It has been a little more than a year now since we started traveling, since we decided to take my work and my daughter’s homeschooling on the road, and still every time we are about to embark on a new adventure I am filled with a sort of anxious fear. I have started to embrace this feeling. Mainly because as I listen to it, I feel it’s not requesting for me to grow roots, but to be mindful of each step. The way I plot my destination has always been for me a sort of listening technique. I listen to what the universe presents, I hold it and feel it, and if it feel right, I say yes. This has a tendency of plotting a course of discovery. I end up in places that are magical with people that are conscious and in adventures I could have never imagined.

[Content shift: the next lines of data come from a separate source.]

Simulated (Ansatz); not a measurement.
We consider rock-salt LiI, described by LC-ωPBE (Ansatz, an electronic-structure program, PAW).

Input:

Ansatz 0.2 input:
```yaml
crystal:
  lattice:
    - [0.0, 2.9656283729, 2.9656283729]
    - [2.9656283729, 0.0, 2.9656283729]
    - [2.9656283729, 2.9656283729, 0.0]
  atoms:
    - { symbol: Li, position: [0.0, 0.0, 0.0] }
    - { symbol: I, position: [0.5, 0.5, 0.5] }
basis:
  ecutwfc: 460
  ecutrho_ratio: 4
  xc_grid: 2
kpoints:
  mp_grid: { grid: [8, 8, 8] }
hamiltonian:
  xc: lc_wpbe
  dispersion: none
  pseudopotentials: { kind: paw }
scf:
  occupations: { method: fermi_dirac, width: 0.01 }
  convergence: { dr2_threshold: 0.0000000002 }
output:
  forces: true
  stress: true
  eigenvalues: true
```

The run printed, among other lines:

This letting go hasn’t always been easy. The very first trip we took in this manner was to New York City. I had lived in NYC for a couple of years during college, but I never grew to understand its flow. So I had a love and hate relationship with it, mostly hate lol, which was confusing when the universe asked me to start there. How did the universe ask? Well, I was sitting on a plane, alone, getting ready to take off to the big apple for a weekend to meet a friend, and this very friendly man from Macedonia sits next to me all frazzled and out of sorts complaining about his seat assignment. He was older than I but quite handsome and well put together, shuffling through he’s handheld items and complaining to me as if he had known me for years, switching from Spanish to English fluidly so sure that I knew both. The whole spirit of the situation put a smile on my face and I just sat back as it unrolled. Then, he stopped. He looked at me. But like REALLY looked at me and said “Hi, I’m Luciano!” and very courteously offered his hand. We talked non-stop for the remainder of the flight and hit topics I found very amusing. Then by the end of the flight he had assumed the role of protector. It’s like he knew who I was and knew what he’s role was, and was clear that I, a stranger he met only 3 hours prior, was trust worthy. He offered me a ride to my destination so I wouldn’t have to take the train which at 3am he considered unsafe, to which I politely declined, and offered me a place to stay any time I was in town. He had a second home in Puerto Rico and family in Sweden so the apartment sat empty often. That was the beginning. The beginning of me saying yes.
At this point I was not ready, I had a bakery that took 75% of my existence to run and I had no idea what was next for me. So I sat with his offer and chatted online with him once in a while just to catch up. And then one day I was ready. I no longer had the bakery. I was ready to see the world. And he was taking off to Puerto Rico. It was perfect sincronicity and I could not say no. SO I said yes! Scared out of my mind, nervous that it was the wrong decision, and so excited to be letting my crazy out.
That was the beginning for me. A new level of letting go of supposed tos, a new level of surrender and the beginning of a journey I could have never imagined. And that is exactly the point of my journey, to go beyond the limits of my knowledge, of my comprehension, of what I consider to be common. And most importantly…take my kids with me. Allow them to develop organically, but not because they are presented with the world I chose to live in but because in seeing what can be, they can create their own universe of wonder. Each step we take is not only a new beginning but it is taken by a new version of ourselves.